In order to bring the change process to a successful conclusion, employees must build up a relevant skillset, the so-called 21th Century Skills. These include the learning skills of critical thinking, creativity, collaboration, and communication; the literacy skills of information, media, and technology; and the life skills of flexibility, leadership, initiative, productivity, and social skills.



We believe that most employees are quite willing to make necessary changes. That’s why we recommend approaches where they are empowered, especially if employees have sufficient command of the 21th Century Skills. Good communication, together with retraining programs, can help people start moving toward new career paths, including those within the same company.



PDM’s project involvement


PDM is partner in two research projects, “SAMEN” and “The Digital Plant of the Future”. SAMEN is a World Class Maintenance project that answers the question how a service provider can develop a technical innovation into an effective business model. In the “Autonomous Plant” Living Lab PDM validates knowledge regarding the autonomous control and maintenance of production facilities.



The second project was initiated by the Brabant Development Agency (BOM), TNO and Eindhoven University of Technology. It’s about realizing an environment where companies can experience how data-driven innovations can be integrated in production facilities. Through the use case “Collection and application of machine data” PDM clarifies the impact of datafication on the packaging, sorting, and material handling industry.


Change is a challenge


The implementation of Industry 4.0 is particularly complex because full integration of business operations must be achieved. PDM is able to establish connections between the different departments within a manufacturing organization and between stakeholders in the industrial chain. PDM understands the challenge for the industry and offers propositions to have real impact. This makes PDM the right partner to realize Industry 4.0.

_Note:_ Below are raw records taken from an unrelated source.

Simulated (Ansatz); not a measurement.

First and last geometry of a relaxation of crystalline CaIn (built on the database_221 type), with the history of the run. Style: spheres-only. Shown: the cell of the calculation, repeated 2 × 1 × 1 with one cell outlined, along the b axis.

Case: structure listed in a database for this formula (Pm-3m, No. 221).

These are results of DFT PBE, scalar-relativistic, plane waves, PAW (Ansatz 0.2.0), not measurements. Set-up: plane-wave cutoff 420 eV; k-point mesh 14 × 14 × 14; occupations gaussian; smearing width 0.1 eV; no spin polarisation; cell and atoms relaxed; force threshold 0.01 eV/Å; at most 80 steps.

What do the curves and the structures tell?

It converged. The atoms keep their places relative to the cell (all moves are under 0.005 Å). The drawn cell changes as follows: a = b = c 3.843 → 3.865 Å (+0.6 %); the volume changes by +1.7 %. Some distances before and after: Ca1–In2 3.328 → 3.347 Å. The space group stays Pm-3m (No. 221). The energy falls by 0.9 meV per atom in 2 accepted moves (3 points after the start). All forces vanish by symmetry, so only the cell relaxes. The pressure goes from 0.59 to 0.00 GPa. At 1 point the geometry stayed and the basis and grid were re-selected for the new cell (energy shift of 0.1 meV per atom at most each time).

During the implementation of Industry 4.0, pays PDM attention to the following aspects:


  • The modular structure of the products
  • Digital documentation to replace paper
  • The communication between all processes in the factory
  • The installation and commissioning of relevant hardware (sensors, transmitters, networks, receivers, cloud, monitors, glasses, actuators, etc.).
  • Analysis of available data, based on which new services can be developed.


Based on the current maturity level of a specific company, tailor-made action plans are developed to successfully implement the digital transformation on a step-by step development path. PDM can help companies that strive for advanced manufacturing to make a change that really works.